Some light Sunday reading for those who wonder about the wisdom of Australian governments selling natural monopolies like airports to private shareholders is to be found in the UK media over a crackdown on some London airport charges.
As stories like this suggest, the issue has put the public and the airlines on the same side of the ‘barricades’ in this long running British brawl. Finance sector media, like Bloomberg, deal more fully with the in-your-face threat of a capital strike by the owners of London Heathrow and London Gatwick.
And it is an issue that may flare up again in Sydney for example, where the Abbott Government is due to ‘soon’ announce a decision on a go ahead with an in-principle approval of the private development of a second airport at the Badgerys Creek site.
Any controversy over the building of Sydney West is likely to be less divisive than it was in the past, and in all probability, largely welcomed. It is a concept whose time has well and truly come.
The difficult issue will be dealing with the consequences of an airport privatisation policy that finished with the sale of Sydney’s Kingsford Smith in 2002 in which price ($5.6 billion) was the big plus, and the granting to the winning consortium the right to screw the public and the city forever with anti-competitive pricing becoming the big, yet seldom highlighted, minus.
The Howard Government allowed for ‘light handed regulation.’ Light, as in allowing Sydney Airport to tell its customers to ‘stick them up’. Subsequent Labor governments were totally useless in trying to remedy the situation as in continuing a policy of allowing the ACCC to monitor how bad things were without it being empowered to do anything about it.
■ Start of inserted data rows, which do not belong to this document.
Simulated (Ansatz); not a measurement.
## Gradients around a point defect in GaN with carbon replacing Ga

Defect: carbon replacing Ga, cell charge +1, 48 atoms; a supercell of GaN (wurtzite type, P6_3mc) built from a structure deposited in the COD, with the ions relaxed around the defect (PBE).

The question of privatising state monopolies in other essential services is a vexed one, on the one hand removing the responsibility of government to fund various things from the public purse, but creating monopolistic pricing regimes with perpetual negative inputs for national economic productivity.
The British airport example is not exactly nor strictly relevant to Australian airports in history or methodology. But it is relevant in terms of UK efforts to prevent air travellers and airlines, and for that matter, airport retailers as well, being exploited by airport owners in situations where the critical mass of market share, and localised domination, worked against good competitive and economic outcomes even though London has multiple, but mostly well spaced airports.
One of the potentially disastrous things the Howard Government did in relation to the sale of Sydney Airport was granting whomever won the bidding the first right of refusal over the ownership of a second jet airport in the Sydney basin. This means that despite all the derision Sydney Airport heaps on the notion of a Sydney West airport, it can elect to go ahead and own one on the designated site to preserve its monopoly pricing power over airport services in the entire Sydney basin and save itself from the competitive pressure that might be applied if the new airport had different owners.
The only way Government can readily deal with this is not to try and change the relevant legislation covering the purchase of Sydney Airport (and any second airport) but to be very, very serious about imposing a strict public interest regulatory environment with effective sanctions over the pricing power of the new airport’s owner should that turn out to be the existing Sydney Airport, or related to it.
The new airport competition laws would also need to envisage the possibility (however unlikely today) that a Sydney West airport of considerable size by 2040 might acquire the much older original Sydney Airport. In the Asian century, and with predictions of a rapid doubling in greater Sydney’s population, such developments are more than possible.